Only One Way? Critical Perspectives on Christian Pluralism

SCM Press recently released Only One Way?: Three Christian Responses to the Uniqueness of Christ in a Religiously Pluralistic World.  The book presents three theologians’ perspectives on religious pluralism in critical dialogue.  These theologians’ past expressions suggest Only One Way’s content:

Gavin D’Costa, Roman Catholic theologian, has rejected absolute religious pluralism (see Gavin D’Costa, The Impossibility of a Pluralist View of Religions, 32 Rel. Stud. 223 (1996)) as fundamentally flawed.  That view could not, for example, evaluate the truth claims of the Deutsche Christen (“German Christians”), who equated Nazism and gospel and were known to preach in SA uniforms; and the Bekennende Kirche (“Confessing Church”), who refused to embrace Nazified, Christo-Aryanism (see Richard J. Evans, The Third Reich in Power 223–28 (2005)).  In an absolute-pluralist view, how could one distinguish between Reichsbischof (“Reich Bishop”) Müller, who preached Hitler, the national redeemer, and Pastor Dietrich Bonhoeffer, who defied National Socialism and was hanged for his involvement in a plot to assassinate Hitler?  (See D’Costa at 226; Evans at 228).  For an account of Bonhoeffer’s defiance of Nazism, pastoral rebellion (he founded an illegal seminary), and eventual execution on April 9, 1945, eleven days before Berlin’s fall, watch Bonhoeffer (Journey Films 2003).

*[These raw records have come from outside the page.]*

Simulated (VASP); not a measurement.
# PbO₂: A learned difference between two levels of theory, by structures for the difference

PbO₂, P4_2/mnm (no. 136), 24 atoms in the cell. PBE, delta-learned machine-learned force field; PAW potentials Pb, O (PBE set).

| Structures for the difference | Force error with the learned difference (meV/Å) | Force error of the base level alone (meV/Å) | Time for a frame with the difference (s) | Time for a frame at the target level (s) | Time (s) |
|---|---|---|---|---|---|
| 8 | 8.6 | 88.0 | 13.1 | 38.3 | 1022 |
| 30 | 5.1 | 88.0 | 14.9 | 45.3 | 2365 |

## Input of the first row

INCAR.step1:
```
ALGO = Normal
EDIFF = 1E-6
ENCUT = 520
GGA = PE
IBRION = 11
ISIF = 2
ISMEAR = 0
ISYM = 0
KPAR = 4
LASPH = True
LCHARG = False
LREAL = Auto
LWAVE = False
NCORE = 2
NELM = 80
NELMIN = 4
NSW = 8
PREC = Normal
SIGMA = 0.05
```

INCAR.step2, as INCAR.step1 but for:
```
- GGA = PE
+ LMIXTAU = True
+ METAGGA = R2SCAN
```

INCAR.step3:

By analogy, from D’Costa’s examples, absolute pluralism would also prevent us, say, from distinguishing between the Islam that gave rise to the 9/11 attacks and the ancient, peaceful, and culturally profound Islam that abhors the violence that occurred on 9/11.

Daniel Strange, reformed evangelical Christian,  has also rejected pluralism, but in an entirely different way.  Strange has suggested that the unique character of the Christian God renders other faiths non-redemptive, even idolatrous.  Strange contrasts the single, co-extensive Father, Son, and Holy Spirit with the single, non-triune God—such as Allah—or a multiplicity of Gods—such as that of the Hindu tradition—and sees them as inherently in conflict.  Strange draws the trinitarian conception of God, he claims, from Christianity’s ultimate authority: scriptural revelation.

Conversely, Paul F. Knitter, liberation theologian, embraces what D’Costa refers to as a pragmatic pluralism (D’Costa, 227).  From the perspective of Knitter, Christ is the Way (‘Oδος, ), yes, but Christ is not the Way to only one destination.  Rather, for the Christian, Christ defines God—expresses God’s nature in its fullness.  But Christ does not confine God.  Thus, the truth to which Christ leads is not limited to the figure of Jesus; it is larger than Jesus and Jesus, therefore, points also to truths other than himself, other than Christianity.  From this viewpoint, Knitter speaks of Buddhism as a faith that both clarifies and corrects his Christian perspective.

SCM describes Only one Way? as follows:

This book presents three different, influential and representative theological approaches towards the world religions. Students are not only introduced to the field, but get three passionate and intelligent ‘takes’ on what is at stake. By means of a response to each of the primary essays, the authors are put into interaction with each other, and are also engaged with the most contemporary scholarship in the field of theology of religions.This sustained and high level critical interaction between the authors provides a feature that is not to be found in any other current work in theology of religions. The three views represent: conservative Roman Catholic Christianity (D’Costa), Reformed evangelical Christianity (Strange) and liberationist liberal Christianity (Knitter). This book will therefore appeal to a very wide theological market from all sections of the theological spectrum.

An exceptional resource for the general reader or student of theology, this volume succinctly introduces the three major Christian positions on religious diversity. Written with theological precision, readable prose and autobiographical detail, the dialogical format puts the reader at the center of an intimate conversation where she can follow closely the moves each theologian makes to defend his position. Simply put, the exchange illuminates the very different stances Christian theologians take in the response to other religions, and helps readers to see the diverse methodological options for a Christian theology of religious pluralism.